This week ends with three pieces I’ve written sitting in three different editors’ queues. That will teach me to file close to on time. (Note to editors, readers, fellow writers and the deadline gods: just kidding!)

5/22/2012: Ad Hoc Reactions to ‘Auto Hop’ Ad Skipping, CEA Digital Dialogue

A day or two after Dish Network announced its Auto Hop automatic commercial-skipping feature, a thought popped into my head: Would fans of this clever use of computer-driven automation of a common human practice also approve of using software to send them a speeding ticket? With two other examples of technology making a generally accepted activity somehow ethically troublesome, I had this week’s CEA post.

Two days later, the debate over this ad-skipping option reached the inevitable Send In The Lawyers phase when Fox Broadcasting sued Dish and Dish sued Fox, ABC, CBS and NBC.

5/24/2012: Tile Your Wall With Video Screens, Discovery News

I usually don’t write about rigged demos, but the wall-sized video display I saw at the Cable Show in Boston raised enough interesting possibilities–both in terms of screen technology and how to use it–that I thought it worth a writeup. (Especially after I realized a parallel between this demo and giant telescopes.) I wasn’t the only one impressed; see, for example, this writeup by Zatz Not Funny’s Mari Silbey.

5/27/2012: The sad lifespan of a laptop battery, USA Today

A reader’s query about his aging Dell laptop gave me a chance to revisit a topic I covered two years ago in my old Help File column for the Post–but back then, I didn’t think to note how the battery-lifespan issue is so much worse on smartphones. The column closes with a tip about avoiding Lord of the Flies-esque unpleasantness when only one outlet is left open at an airport gate that you read here first.

Update, 6/9/2012: I remembered to finish writing the headline.

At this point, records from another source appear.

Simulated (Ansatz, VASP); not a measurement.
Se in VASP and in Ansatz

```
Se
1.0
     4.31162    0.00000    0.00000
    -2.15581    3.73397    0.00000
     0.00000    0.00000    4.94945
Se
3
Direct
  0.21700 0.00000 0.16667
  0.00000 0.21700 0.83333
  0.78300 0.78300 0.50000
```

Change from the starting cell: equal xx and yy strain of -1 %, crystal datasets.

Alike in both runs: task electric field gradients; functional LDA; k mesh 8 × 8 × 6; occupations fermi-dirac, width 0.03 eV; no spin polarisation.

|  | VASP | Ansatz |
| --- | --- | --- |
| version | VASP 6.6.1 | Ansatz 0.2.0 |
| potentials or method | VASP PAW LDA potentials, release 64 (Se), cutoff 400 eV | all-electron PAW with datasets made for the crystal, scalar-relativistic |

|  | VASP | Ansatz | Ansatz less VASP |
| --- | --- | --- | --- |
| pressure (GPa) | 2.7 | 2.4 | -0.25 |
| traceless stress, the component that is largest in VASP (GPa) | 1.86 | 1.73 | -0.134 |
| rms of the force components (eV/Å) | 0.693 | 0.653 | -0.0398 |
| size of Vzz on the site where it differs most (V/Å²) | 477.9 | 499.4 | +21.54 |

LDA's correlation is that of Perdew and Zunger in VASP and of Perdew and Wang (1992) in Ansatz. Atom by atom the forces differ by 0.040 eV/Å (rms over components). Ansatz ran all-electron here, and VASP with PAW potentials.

A cord cutter visits the Cable Show

I spent the first half of this week at a place I wasn’t sure I’d be welcome–the Cable Show, the annual convention put on by the National Cable & Telecommunications Association. After my wife and I canceled our Dish Network TV service back in October of 2009 and realized we could live without pay TV, I’ve repeatedly suggested that other TV subscribers weigh that option.

ImageFortunately, no bouncer tossed me out of the convention center in Boston (disclosure: one reason I attended was the chance to stay with my brother and catch up with his family), and I learned a few things about the market I’ve been avoiding since 2009.

(Yes, even though one of my clients is cable giant Discovery Communications. The irony is duly noted.)

One was that there is an enormous amount of stuff to watch on TV if you’re willing to pay for it–as JetBlue reminded on my way to and from Boston. Another was that the cable industry has recognized that the cable box is not exactly everybody’s  favorite gadget and is working to streamline its interface and reduce its power consumption. (My wrap-up of that awaits an editor’s attention; my photos of the show are up.)

But I also got a reminder that in some fundamental ways, the cable industry thinks it’s doing fine–NCTA president Michael Powell said in his opening keynote that “this industry has never been content to rest on aging business models”–and doesn’t need a fundamental change of course.

I don’t recall hearing the words “à la carte” spoken at any point, nor did I run into any serious discussions about the lesser step of offering subscribers a wider choice of channel bundles. “AllVid”–a nebulous proposal by the Federal Communications Commission for a unified standard for subscription-TV reception that might open the market for tuning and reception hardware–only came up when I asked an FCC staffer about it after a panel on regulatory issues had failed to mention the topic.

And you can continue to forget about paying for real-time online access to shows without the conventional cable subscription required by such Web-viewing options as HBO Go. The industry sees that and other cable-subscription-first “TV Everywhere” offerings as customer-retention moves, not ways to draw in new viewers.

And as for cord-cutting–a topic that drew me to Boston a year ago, when I led a panel about the topic at Free Press’s media-reform conference–the cable industry doesn’t seem to think it’s a serious issue. Chief executives and lower-ranking staffers all repeated that it’s not losing any viewers it would want to keep. For example, during Tuesday’s opening session, Time Warner CEO Jeff Bewkes said a predicted wave of cord cutting “didn’t happen” except for “economically challenged customers… many of who didn’t even have boadband at home.”

I thought about standing up, waving my hand and shouting “dude, I’m right here!” But I did not.

I might have also said then that my brother and his wife cut the cord last summer (while retaining a Comcast Internet connection). After day one of the show, I went home to my brother’s house and watched a few episodes of NBC’s Community on his paid-for Hulu Plus subscription. After day two, we caught an episode of HBO’s Game Of Thrones that he obtained… somehow.